Eric Schrock's Blog

How not to code

March 31, 2005

This little gem came up in conversation last night, and it was suggested that it would make a rather amusing blog entry. A Solaris project had a command line utility with the following, unspeakably horrid, piece of code:

/*
* Use the dynamic linker to look up the function we should
* call.
*/
(void) snprintf(func_name, sizeof (func_name), "do_%s", cmd);
func_ptr = (int (*)(int, char **))
dlsym(RTLD_DEFAULT, func_name);
if (func_ptr == NULL) {
fprintf(stderr, "Unrecognized command %s", cmd);
usage();
}
return ((*func_ptr)(argc, argv));

So when you type “a.out foo”, the command would sprintf into a buffer to make “do_foo”, and rely on the dynamic linker to find the appropriate function to call. Before I get a stream of comments decrying the idiocy of Solaris programmers: the code will never reach the Solaris codebase, and the responsible party no longer works at Sun. The participants at the dinner table were equally disgusted that this piece of code came out of our organization. Suffice to say that this is much better served by a table:

for (i = 0; i < sizeof (func_table) / sizeof (func_table[0]); i++) {
if (strcmp(func_table[i].name, cmd) == 0)
return (func_table[i].func(argc, argv));
}
fprintf(stderr, "Unrecognized command %s", cmd);
usage();

I still can’t imagine the original motivation for this code. It is more code, harder to understand, and likely slower (depending on the number of commands and how much you trust the dynamic linker’s hash table). We continually preach software observability and transparency – but I never thought I’d see obfuscation of this magnitude within a 500 line command line utility. This prevents us from even searching for callers of do_foo() using cscope.

This serves as a good reminder that the most clever way of doing something is usually not the right answer. Unless you have a really good reason (such as performance), being overly clever will only make your code more difficult to maintain and more prone to error.

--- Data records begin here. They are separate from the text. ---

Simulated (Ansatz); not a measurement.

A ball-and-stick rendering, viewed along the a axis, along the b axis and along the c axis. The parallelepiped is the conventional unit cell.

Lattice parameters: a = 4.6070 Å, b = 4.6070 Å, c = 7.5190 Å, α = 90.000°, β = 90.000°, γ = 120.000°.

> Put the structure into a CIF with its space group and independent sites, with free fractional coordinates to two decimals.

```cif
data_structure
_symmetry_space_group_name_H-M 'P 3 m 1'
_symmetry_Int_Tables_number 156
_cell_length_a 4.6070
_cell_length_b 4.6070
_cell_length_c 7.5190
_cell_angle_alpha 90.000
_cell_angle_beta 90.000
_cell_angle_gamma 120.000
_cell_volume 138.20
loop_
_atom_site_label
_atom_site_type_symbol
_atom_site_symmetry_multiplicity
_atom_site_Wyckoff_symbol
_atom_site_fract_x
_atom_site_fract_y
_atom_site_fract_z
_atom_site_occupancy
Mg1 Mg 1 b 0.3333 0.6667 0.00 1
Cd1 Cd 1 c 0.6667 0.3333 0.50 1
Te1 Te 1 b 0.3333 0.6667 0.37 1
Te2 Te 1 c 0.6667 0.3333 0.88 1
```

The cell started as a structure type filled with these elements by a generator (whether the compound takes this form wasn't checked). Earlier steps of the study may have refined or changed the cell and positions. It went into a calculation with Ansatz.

Update – Since some people seem a little confused, I thoght I’d elaborate two points. First off, there is no loadable library. This is a library linked directly to the application. There is no need to asynchronously update the commands. Second, the proposed function table does not have to live separately from the code. It would be quite simple to put the function table in the same file with the function definitions, which would improve maintainability and understability by an order of magnitude.

3 Responses

  1. I don’t think this is all that clear-cut. There are certainly advantages to either approach.
    The major advantage of using the dynamic linker is that you don’t have to maintain a separate table of functions and keep it in sync with the functions available. That’s a major source of possible bugs eliminated.

  2. I would have to agree with the previous comment. This scheme could be used to provide an system of extensions to an application. Of course, if the functions are known at compile time, then the table is obviously better. If functions are only known at run time, the lookup seems reasonable.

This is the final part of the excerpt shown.